It was not inevitable that a military strong enough to
defend U.S. interests could avoid state capture or resist a military coup—it
wasn’t even likely. In fact, no subject worried America’s Founding Fathers more
than the risk of a standing army threatening civilian governance. Complaints
about the potential danger posed by military forces are prominent in the
Declaration of Independence. Thirteen of the 85 Federalist Papers directly
address the issue. The Constitution would not have been ratified without the
Second and Third Amendments’ protections against the federal government’s use
of military force. Beginning with the 1795 Calling Forth Act and in subsequent
legislation, Congress restrained the chief executive’s ability to mobilize
militia. The Founders would be astonished to see how massive the country’s
defense establishment has become today, and even more surprised by its
tradition of deference to civilian authority.
How a country founded in fear of a standing army came to
think of its military as a bulwark of American democracy is the subject of my
work. As with so many other good things in American governance, George
Washington’s example was crucial. While commander in chief of the Continental
Army, Washington didn’t make demands of Congress; he pleaded and entreated,
consistently reinforcing the war powers of the civilian authorities. Although
he preferred a strategy of decisive battle, he adopted a “war of posts” because
it was the best his army could carry out with the resources that Congress had
provided. When Alexander Hamilton argued that the army should intimidate
Congress into giving itself revenue-raising powers, Washington cautioned that
an army “is a dangerous instrument to play with.” At the end of the war,
Washington publicly surrendered
his commission to Congress, “bidding an affectionate farewell to this
august body, under whose orders I have so long acted.” Washington’s adroit
handling of the 1794 Whiskey Rebellion as president established that a
democratic government could legitimately compel compliance with the law,
including by using the military. His unfailing commitment to civilian authority
gave time for government institutions to sink roots, and established norms that
gelled into the professional ethos of our military today.

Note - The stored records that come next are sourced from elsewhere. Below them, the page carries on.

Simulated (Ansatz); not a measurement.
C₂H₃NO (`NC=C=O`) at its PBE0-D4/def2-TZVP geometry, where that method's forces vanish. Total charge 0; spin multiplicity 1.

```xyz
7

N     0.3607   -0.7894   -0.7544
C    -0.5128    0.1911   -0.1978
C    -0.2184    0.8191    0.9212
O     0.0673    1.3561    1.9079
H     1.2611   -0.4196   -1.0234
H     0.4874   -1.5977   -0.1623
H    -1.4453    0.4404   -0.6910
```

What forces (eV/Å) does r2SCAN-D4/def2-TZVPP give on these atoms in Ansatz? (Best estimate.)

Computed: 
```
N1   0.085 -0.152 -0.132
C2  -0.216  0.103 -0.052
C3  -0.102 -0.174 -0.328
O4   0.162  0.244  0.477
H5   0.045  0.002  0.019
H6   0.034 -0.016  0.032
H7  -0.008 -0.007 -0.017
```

Those norms weren’t uniformly respected by either
civilian or military leaders during the 18th and 19th centuries. The first
American president to vet military officers by their political affiliation was
Thomas Jefferson. Andrew Jackson, Zachary Taylor, John Fremont (twice!),
William Tecumseh Sherman, Ulysses Grant, George Armstrong Custer, and other
military officers exceeded their orders in ways that created severe political
problems for the presidents they served. But they are all examples of singular
leaders taking initiative in the conduct of their military duties, not of the
gathering of armies to threaten the government.
The most
difficult civil-military case to assess is that of Grant. During the
constitutional crisis of 1867–68, President Andrew Johnson fired the secretary
of war and attempted to appoint Grant in his place while Grant was also serving
as commander of the U.S. Army. When Congress threatened Grant with five years
in prison and a $10,000 fine if he accepted the dual appointment, Johnson
offered to do the time and pay the fine should Grant uphold the president’s
authority. Grant was thrust into the most consequential civil-military test
that any American officer has had to navigate, namely deciding which of the two
constitutionally authorized sources of civilian control to obey—Congress or the
executive. Grant chose to obey the law, not the commander in chief,
establishing that in peacetime, congressional authority takes precedence.
In the 1870s, political jockeying led to what would
become the nation’s most important restriction on the use of military forces
domestically, the Posse Comitatus Act. For more than a decade after the Civil
War ended, formerly seceded states remained under military occupation. Violence
was so prevalent that, in 1871, Grant invoked martial law in South Carolina. He
sent federal troops to protect legislatures and polling places, and even to
supervise the counting of ballots in Louisiana, South Carolina, and Florida
during the 1876 presidential election. By that time, however, support for
Reconstruction had waned. Rutherford B. Hayes, the Republican presidential
nominee, made a pledge to end it in exchange for the southern states’ votes,
and won. Congress enacted the bargain in 1878 by prohibiting, via Posse
Comitatus, the use of U.S. military forces for law enforcement unless Congress
authorizes such action, it is requested by a governor, or the president invokes
the Insurrection Act. (Just last year, in Trump vs. Illinois, the
Supreme Court reinforced
this restriction.) Presidents can also override Posse Comitatus to ensure
that states respect constitutional rights. Dwight Eisenhower did this in 1957
by federalizing the Arkansas National Guard and sending active-duty troops to
the state—over the governor’s objection—to enforce the Court’s Brown v.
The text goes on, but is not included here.